Review: The Hunger Games: Mockingjay – Part 1 (2014)
The Hunger Games: Mockingjay – Part 1 changes direction story-wise from the first two films while continuing to develop the series’ core thematic interests. The main difference is that there are no Hunger Games in this movie. No teenaged tributes from the impoverished districts fighting to the death for the enjoyment of the Capitol. The previous movie, Catching Fire, ended with Katniss Everdeen (Jennifer Lawrence) being helicoptered to safety after destroying the stadium for the games. Her partner Peeta Mellark (Josh Hutcherson) was left behind in the hands of the Capitol. The start of Mockingjay – Part 1 finds Katniss in District 13, the rebel district long thought destroyed but actually still populated. The rebels live deep underground, building arms and biding their time.

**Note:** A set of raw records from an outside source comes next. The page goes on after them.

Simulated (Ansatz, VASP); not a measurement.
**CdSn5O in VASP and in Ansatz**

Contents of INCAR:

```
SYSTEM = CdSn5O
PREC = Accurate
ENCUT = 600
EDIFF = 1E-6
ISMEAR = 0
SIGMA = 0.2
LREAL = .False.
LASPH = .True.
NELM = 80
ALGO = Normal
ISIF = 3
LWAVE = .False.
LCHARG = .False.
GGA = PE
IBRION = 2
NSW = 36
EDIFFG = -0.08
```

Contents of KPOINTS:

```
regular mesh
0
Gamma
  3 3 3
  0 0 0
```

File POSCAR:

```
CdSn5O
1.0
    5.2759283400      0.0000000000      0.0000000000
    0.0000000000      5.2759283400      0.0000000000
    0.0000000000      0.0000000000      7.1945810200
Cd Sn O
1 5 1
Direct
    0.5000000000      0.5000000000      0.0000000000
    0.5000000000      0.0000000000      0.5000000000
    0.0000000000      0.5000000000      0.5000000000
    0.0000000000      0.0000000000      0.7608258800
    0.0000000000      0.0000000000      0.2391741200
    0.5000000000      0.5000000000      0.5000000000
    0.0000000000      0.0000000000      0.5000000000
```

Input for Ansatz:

With the arrival of Katniss, the rebels think their chance to overthrow the Capitol has finally come. As winner of the 74th Hunger Games and destroyer of the 75th, Katniss has become a folk hero in the districts. Defector Plutarch Heavensbee (Philip Seymor Hoffman) wants to use Katniss as the “Mockingjay”—the symbol of the rebellion and the centre of his propaganda—but rebel President Alma Coin (Julianne Moore) isn’t so sure whether this girl from District 12 has what it takes to be the face of the rebellion.
Images—how you control them, including the image of yourself, and how you use them to control other people—have always been central in The Hunger Games series. If the first two films are concerned, in part, with how the tributes create their images during the campaign leading up to the Hunger Games and then control their images during the televised death-match, Mockingjay – Part 1 is concerned with the role of images in war, rebellion, and revolution. As the former head game-maker, Plutarch is well aware that the Capitol controls the districts through show as well as force (the Hunger Games being their most fearsome display), and so he believes the rebellion needs to use Katniss’s image of natural defiance to galvanize the people.
As the title indicates, Mockingjay – Part 1 only recounts the first half of the last novel. This has become a prominent trend in YA series adaptations eager to stretch their source material into more movie events and therefore more movie bucks. I haven’t read Suzanne Collins’ last two books, but I was surprised to find this movie pretty compelling as a whole. It doesn’t seem stretched or full of filler, and I have to say, after the usual exhaustion I feel during the final battles of most blockbusters, I was happy to see the film stay more character-driven than action-driven. Like Harry Potter and the Deathly Hallows: Part 1, this first part of Mockingjay plays up the sombre atmosphere and builds tension before the inevitable big battle of Part 2. Whether some filmgoers will feel like they’re being unfairly bled is a valid criticism.
There’s not much action, and the measured amount there is is nothing special. It’s the scenes about making the propaganda that are the most interesting. The climactic sequence, which involves a small mission into the Capitol intercut with a conversation between Katniss and President Snow (Donald Sutherland), is fine, but the scenes showing the revolutionary acts Katniss inspires are the most compelling. The film nicely addresses how the rebels construct Katniss as the Mockingjay (thus suggesting the controlling nature of both institutions of authority and organized rebellion), while also demonstrating that it’s Katniss’s personal touch and spontaneous fire that makes her such a potent symbol. We also see how President Snow creates a distressing symbol for his own purposes.
While Lawrence’s Katniss does come across as a rousing hero, Katniss’s personality is also one of the annoyances of the film, and the decision to divide the final chapter into two movies may have exacerbated the issue. As a character points out in the film, Katniss is incapable of seeing beyond her immediate concerns and passions. This is both her greatest strength and her greatest weakness.
In this respect, Katniss is a lot like Captain Kirk: they are both heroes who will sacrifice everything for those closest to them, and they both always personalize the conflicts they’re involved in. They’re not ones to make sacrifices for ideals, for “the cause.”
I kept waiting for Katniss to realize that what’s going on is bigger and more important than her relationship with Peeta. Think of the big picture, Katniss, the common good! Perhaps this is a lesson she’ll learn in Part 2.
7 out of 10
The Hunger Games: Mockingjay – Part 1 (2014, USA)
Directed by Francis Lawrence; screenplay by Peter Craig & Danny Strong based on the novel by Suzanne Collins; starring Jennifer Lawrence, Josh Hutcherson, Liam Hemsworth, Woody Harrelson, Elizabeth Banks, Julianne Moore, Philip Seymour Hoffman, Jeffrey Wright, Stanley Tucci, and Donald Sutherland.